Spaces and Areas Best Suited for High-Pressure Laminate Surfaces

High-pressure laminate surfaces can be applied to almost any room in a dwelling, from the traditional kitchen and bathroom locations to the living room, den, bedrooms, and playrooms. Designers can play with these materials in ways they can’t with other surfaces.

Kitchens and Bathrooms

Kitchens and bathrooms have always been obvious places where designers need to consider surfaces. In kitchens, countertops and backsplashes are high-priority locations, and designers often think first about traditional stone or ceramics. Both require specialists to install, and ceramic tiles carry the added challenge of requiring grout, which can be troublesome to clean. Materials such as high-pressure laminates not only open up the options for a never-ending variety of countertop and backsplash designs, but they also can be applied to many other spaces in the kitchen: the vertical sides of kitchen islands, on table tops and cabinet fronts, and even on doors.
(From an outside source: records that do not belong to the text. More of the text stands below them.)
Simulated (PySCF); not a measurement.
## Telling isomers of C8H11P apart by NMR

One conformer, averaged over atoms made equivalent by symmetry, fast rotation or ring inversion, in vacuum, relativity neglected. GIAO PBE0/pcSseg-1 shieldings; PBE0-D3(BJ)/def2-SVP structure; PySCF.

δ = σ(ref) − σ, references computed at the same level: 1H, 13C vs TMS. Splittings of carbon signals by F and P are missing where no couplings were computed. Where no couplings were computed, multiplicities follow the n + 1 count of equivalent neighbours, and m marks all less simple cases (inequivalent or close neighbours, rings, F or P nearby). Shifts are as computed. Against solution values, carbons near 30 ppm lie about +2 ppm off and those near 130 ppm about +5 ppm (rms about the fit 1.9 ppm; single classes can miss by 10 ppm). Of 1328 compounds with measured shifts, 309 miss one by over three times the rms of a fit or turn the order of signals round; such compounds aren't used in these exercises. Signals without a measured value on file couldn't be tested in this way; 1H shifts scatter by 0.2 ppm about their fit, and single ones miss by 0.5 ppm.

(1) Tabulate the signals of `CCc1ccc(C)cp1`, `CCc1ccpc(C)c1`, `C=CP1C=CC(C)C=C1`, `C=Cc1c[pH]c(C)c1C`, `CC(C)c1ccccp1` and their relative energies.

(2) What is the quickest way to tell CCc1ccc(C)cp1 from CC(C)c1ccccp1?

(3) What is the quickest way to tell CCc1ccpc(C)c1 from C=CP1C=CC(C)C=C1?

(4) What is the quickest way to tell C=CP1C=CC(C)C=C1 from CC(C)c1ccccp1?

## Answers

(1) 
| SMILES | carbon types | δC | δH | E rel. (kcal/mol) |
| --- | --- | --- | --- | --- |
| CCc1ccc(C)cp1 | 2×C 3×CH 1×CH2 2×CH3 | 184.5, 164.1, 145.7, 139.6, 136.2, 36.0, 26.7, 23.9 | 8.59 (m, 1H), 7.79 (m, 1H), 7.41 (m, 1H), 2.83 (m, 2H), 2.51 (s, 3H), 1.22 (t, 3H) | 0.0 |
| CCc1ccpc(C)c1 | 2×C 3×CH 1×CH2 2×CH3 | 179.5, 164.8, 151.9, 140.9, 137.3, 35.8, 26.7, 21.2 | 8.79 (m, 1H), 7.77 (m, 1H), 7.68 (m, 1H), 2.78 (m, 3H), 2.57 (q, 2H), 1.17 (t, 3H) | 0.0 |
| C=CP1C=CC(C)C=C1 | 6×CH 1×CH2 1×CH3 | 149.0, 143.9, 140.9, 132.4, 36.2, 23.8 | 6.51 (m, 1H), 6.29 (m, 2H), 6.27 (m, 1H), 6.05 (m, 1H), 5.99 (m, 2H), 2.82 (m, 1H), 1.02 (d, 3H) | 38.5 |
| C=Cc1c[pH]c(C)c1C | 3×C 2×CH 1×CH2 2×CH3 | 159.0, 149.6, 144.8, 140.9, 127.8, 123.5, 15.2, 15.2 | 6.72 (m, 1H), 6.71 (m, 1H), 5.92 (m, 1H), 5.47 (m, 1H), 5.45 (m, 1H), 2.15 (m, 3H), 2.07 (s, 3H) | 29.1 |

laminate surface conter tops in kitchen.   laminate surface conter tops in kitchen.

Kitchen cabinets make an ideal location to specify some of the more innovative surface materials available today.

Bathrooms also often lend themselves to stone and ceramic materials for sink and shower areas where water resistance is a priority. But, much like kitchens, they also can be livened up with more decorative materials on cabinet facings, permanent shelves, and vanity tops.

Living Rooms and Dens

Today, living rooms and dens can easily be customized with permanent bookshelves, sliding doors, and feature wall panels, all of which benefit from different surface options. Lighter-weight materials such as laminates and leather veneers can bring wall panels to life and drastically change the interior design of a room. For example, recycled leather veneer panels can add a feeling of traditional warmth and character to a den, or even provide an upscale look for tabletops.

laminate surface conter tops in kitchen.

Bedrooms

Bedrooms lend themselves well to unique surfacing choices that help people personalize their space. Closet doors, for example, can be customized to bring colors and patterns into the room.

Kids’ bedrooms in particular offer a great opportunity for designers to have some fun with new surface materials. Closet and room doors can instantly be transformed by fun and funky feature walls and doors, including writable surfaces, which we’ll discuss in more depth later.

laminate surface conter tops in kitchen.

Laundry Rooms

In some dwellings, particularly multifamily residences, the laundry room may in fact be serving double duty with another part of the unit. Laundry rooms can be turned into a more usable space simply by applying less-expensive surfacing in nontraditional places. For example, with the right material, the tops of front-loading washers and dryers can easily be turned into a tabletop. With the addition of shelving and a few cabinets on the wall, the space can be transformed from a place simply to do laundry to a room with additional storage.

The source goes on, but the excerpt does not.